The One That Got Away 2.0 — — Attack of the Desert Bread Fox, Casa Sirica, Shipwrecks, BCS, Mexico
“Pancho needs your prayers it’s true/Save a few for lefty too/He only did what he had to do/And now he’s growing old”
To describe my digs at Shipwrecks Beach the Mexican/Spanish phrase “casa muy rustica” is only the first point of departure. Planet Mose Shipwrecks is a small rundown casita loaned to me by an old friend from Connecticut. (Though it is a step up from the original Planet Mose which was a crumbling squat back in the desert) It has everything a wintery desert dweller needs: Solar electricity (minimal) hot shower, flush toilet, enclosed bedroom/writing studio and an outdoor kitchen.
It is the kitchen that has become so attractive to the local fauna.
For sure you are not going to keep the desert field mice out of anything. With most of the mice-eating snakes deep in their burrows for winter hibernation, the warm blooded, rubber jointed, wall walking field mice have the run of the local planet. They can virtually squeeze themselves flat and get through the tiniest of openings. They are impressive omnivores. But their acquired addictive taste for Skippy peanut butter has been their downfall. I’ll explain sometime how to build a plastic bucket, wire-strung- rolling-coke-can, PB-baited mouse trap; you can net up to ten-mice per night. Great if you have a keen taste for mouse-roll sushi….(no-no I’m not that desperate…not yet)

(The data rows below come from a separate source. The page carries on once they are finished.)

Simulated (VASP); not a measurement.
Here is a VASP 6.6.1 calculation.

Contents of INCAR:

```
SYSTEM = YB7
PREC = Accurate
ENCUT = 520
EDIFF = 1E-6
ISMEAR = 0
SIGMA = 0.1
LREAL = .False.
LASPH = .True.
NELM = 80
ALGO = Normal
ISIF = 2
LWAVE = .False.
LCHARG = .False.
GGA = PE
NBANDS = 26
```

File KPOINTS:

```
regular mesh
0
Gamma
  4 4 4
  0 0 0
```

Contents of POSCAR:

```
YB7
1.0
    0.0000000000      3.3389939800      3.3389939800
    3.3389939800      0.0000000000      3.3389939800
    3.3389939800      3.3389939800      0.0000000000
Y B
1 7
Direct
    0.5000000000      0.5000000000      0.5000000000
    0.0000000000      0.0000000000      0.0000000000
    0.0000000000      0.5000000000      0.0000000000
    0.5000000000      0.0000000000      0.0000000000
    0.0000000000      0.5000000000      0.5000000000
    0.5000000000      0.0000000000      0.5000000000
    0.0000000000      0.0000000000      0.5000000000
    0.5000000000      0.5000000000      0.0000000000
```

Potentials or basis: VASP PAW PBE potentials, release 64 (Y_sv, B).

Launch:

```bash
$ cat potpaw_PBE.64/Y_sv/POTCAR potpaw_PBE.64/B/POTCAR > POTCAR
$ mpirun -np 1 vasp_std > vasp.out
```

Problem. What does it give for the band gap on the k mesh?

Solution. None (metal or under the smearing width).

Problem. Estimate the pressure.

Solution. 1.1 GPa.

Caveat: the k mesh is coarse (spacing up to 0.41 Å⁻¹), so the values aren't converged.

But in the last two weeks the outdoor kitchen has been the focus of a much more interesting, elusive, and clever predator. I, actually, had no idea she even existed: The Desert Bread Fox.
The mystery began after I had been here one week and had the opportunity do to some hefty grocery shopping. I bought all the usual stuff. Tortillas (maize), black beans, brown rice, farm eggs, canned milk, tomatoes, an onion, jalapenos, problanos, peanut butter and jam and a good-sized loaf of Bimbo Pan Intigral (sliced whole wheat bread).
As I am a clever and experienced desert dweller, I hung my perishable foodstuffs from the ceiling in wire baskets and placed the dry goods in two pest-proof containers: 1) a defunct boat cooler (extra large) with a stout lid and 2) a plastic cargo box, bright yellow also with a tight lid.
All ship shape and ready for breakfast. I turned in early to get a good night’s sleep.
Ah…I said to myself in my bleary dreams, What is that scratching thumping sound? Only the ocean waves breaking on the beach? A distant rumbling of rain? The sound of someone in my kitchen? Yikes!
I woke up sometime later with the old-man’s desire to pee in the night. Glancing at the outdoor kitchen as I walked by, I noticed the boat cooler somewhat askew. Flashlight shining. Boat cooler slightly open. Further investigate. All is well. Everything in order….nothing missing…
Except that when I went to make breakfast toast for my eggs and potatoes…..Where is my Bimbo bread?
Nowhere, is where it is.
I’m not as dumb a human as I look (or appear on the page). I soon realized someone stole my bread.
No worries. Soon another trip to town. More groceries. This time a nice loaf of French bread from the La Comer (Mexican grocery chain). And another loaf of Bimbo for sandwiches.
Soon another sleep-full night. The bread stored securely in the yellow plastic cargo box. A cement block placed on the lid. More rumbling dreams. This time with a crash.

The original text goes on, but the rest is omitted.